Round two continued without the Commission intervening, however Kizer felt that he needed to step in before the 3rdRound started after he noticed improper activity.

“After round two, I watched him like a hawk,” said Kizer. “I’ve only entered the ring maybe three or four times (in my career) during a fight, but I did this time.

“They didn’t take a big glob and throw it on his back. After putting Vaseline on (St-Pierre’s) face, he put his hands on his body. I don’t know if it was intentional or not, but it was improper,” Kizer continued.

Kizer did confirm that an inspector used a towel to wipe St-Pierre’s back between rounds two and three, and three and four.

Although it is highly unlikely that the Commission would overturn St-Pierre’s dominating victory, his corner could be in some hot water if Penn’s camp decides to proceed with a formal complaint. In fact, they could be anyways if the Commission chooses to investigate on their own merit.

“There are four bases for Nevada law to overturn the outcome of a fight: a failed drug test, a scoring error, the referee misinterpreting and applying the rules, or collusion,” Kizer stated.

After the bout, Kizer expressed his disappointment in GSP’s trainer, Jackson, and Muay Thai coach, Nurse, for their behavior that night, whether it was intentional or not.

On Sunday night, Jay Dee Penn, BJ’s older brother, stated that they did intend to file a formal complaint with the Commission on Monday, however as of late afternoon, nothing had been sent.
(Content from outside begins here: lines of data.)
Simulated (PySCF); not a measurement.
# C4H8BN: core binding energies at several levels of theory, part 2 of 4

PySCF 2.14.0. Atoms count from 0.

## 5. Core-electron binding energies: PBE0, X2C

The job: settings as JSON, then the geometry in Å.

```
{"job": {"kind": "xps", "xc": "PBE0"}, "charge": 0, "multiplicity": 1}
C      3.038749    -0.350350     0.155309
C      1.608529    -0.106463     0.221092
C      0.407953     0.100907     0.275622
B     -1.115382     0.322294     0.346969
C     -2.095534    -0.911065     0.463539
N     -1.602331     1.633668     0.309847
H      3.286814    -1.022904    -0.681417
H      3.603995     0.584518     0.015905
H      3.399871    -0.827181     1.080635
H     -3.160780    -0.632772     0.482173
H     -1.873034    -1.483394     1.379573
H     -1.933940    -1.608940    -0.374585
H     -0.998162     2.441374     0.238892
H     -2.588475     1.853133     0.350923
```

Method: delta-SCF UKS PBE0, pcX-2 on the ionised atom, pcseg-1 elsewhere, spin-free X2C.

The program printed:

“I told them I was disappointed and that they may have tainted Mr. St-Pierre’s victory,” he said. “I told them if it happens again, it will probably be the last time they work a corner in Nevada. Basically, they said, ‘Look, we’re sorry. We’re not trying to do anything. It was an accident.’ Whether it was intentional or not, I don’t know. It was improper.”

Jackson stated yesterday that it was a complete misunderstanding, and by no means were they trying to gain an illegal advantage.

“So in between rounds, (Steve Friend) had this little drill that you do – and Phil Nurse is the one who knows how to do it – he showed Phil, and this is what Georges wanted, so we did that,” Jackson told MMAWeekly.com. “But this is why we were doing it. He rubbed your back and tapped your chest; I don’t know exactly how it works. But anyways, what that’s supposed to do is get your energy in line, or motivated or whatever. So in between rounds, we had Phil Nurse do that.”

Steven Friend is a “witch doctor” that St-Pierre met when he first moved his training down to Jackson’s Submission Fighting in Albuquerque, New Mexico. Friend has worked with many other MMA fighters, including former UFC champions Randy Couture and Matt Hughes.

“Of course, (Penn’s camp) is free to argue (that there is cause to overturn the outcome),” Kizer added. “(But) it was a violation of (St-Pierre’s) cornerman.”